How to implement Better Binary Quantization (BBQ) into your use case and why you should

Vector search provides the foundation when implementing semantic search for text or similarity search for images, videos, or audio. With vector search, the vectors are mathematical representations of data that can be huge and sometimes sluggish. Better Binary Quantization (hereafter referred to as BBQ) works as a compression method for vectors. It allows you to find the right matches while shrinking the vectors to make them faster to search and process. This article will cover BBQ and rescore_vector, a field only available for quantized indices that automatically rescores vectors.

All complete queries and outputs mentioned in this article can be found in our Elasticsearch Labs code repository.

Why would you implement this in your use case?

Note: for an in-depth understanding of how the mathematics behind BBQ works, please check out the “Further learning” section below. For the purposes of this blog, the focus is on the implementation.

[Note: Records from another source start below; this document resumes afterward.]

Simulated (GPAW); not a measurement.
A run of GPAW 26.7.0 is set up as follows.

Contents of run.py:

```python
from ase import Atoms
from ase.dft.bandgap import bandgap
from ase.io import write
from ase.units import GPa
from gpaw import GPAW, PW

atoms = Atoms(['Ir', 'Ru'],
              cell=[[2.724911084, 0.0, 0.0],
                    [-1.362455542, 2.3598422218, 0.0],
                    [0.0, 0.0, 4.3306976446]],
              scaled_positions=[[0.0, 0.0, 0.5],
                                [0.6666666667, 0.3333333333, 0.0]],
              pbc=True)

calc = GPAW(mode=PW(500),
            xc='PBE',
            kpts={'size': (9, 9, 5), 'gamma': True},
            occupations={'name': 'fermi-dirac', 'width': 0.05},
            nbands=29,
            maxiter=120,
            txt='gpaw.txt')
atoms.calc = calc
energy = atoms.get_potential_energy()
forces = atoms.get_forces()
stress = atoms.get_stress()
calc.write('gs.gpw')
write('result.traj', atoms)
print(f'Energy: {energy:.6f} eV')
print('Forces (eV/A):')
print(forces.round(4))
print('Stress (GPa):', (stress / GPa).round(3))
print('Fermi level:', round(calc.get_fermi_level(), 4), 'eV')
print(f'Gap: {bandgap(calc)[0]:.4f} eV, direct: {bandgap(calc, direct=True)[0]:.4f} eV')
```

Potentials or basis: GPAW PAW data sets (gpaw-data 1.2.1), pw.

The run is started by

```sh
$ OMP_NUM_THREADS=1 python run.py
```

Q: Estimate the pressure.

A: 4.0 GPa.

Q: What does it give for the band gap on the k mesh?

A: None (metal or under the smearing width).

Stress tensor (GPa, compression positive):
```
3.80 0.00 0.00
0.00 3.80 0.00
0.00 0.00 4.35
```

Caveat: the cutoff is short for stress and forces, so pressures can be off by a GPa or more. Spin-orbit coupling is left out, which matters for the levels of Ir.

While the mathematics is intriguing and it is crucial if you want to fully grasp why your vector searches remain precise. Ultimately, this is all about compression since it turns out that with the current vector search algorithms you are limited by the read speed of data. Therefore if you can fit all of that data into memory, you get a significant speed boost when compared to reading from storage (memory is approximately 200x faster than SSDs).

There are a few things to keep in mind:

Graph-based indices like HNSW (Hierarchical Navigable Small World) are the fastest for vector retrieval.
- HNSW: An approximate nearest neighbor search algorithm that builds a multi-layer graph structure to enable efficient high-dimensional similarity searches.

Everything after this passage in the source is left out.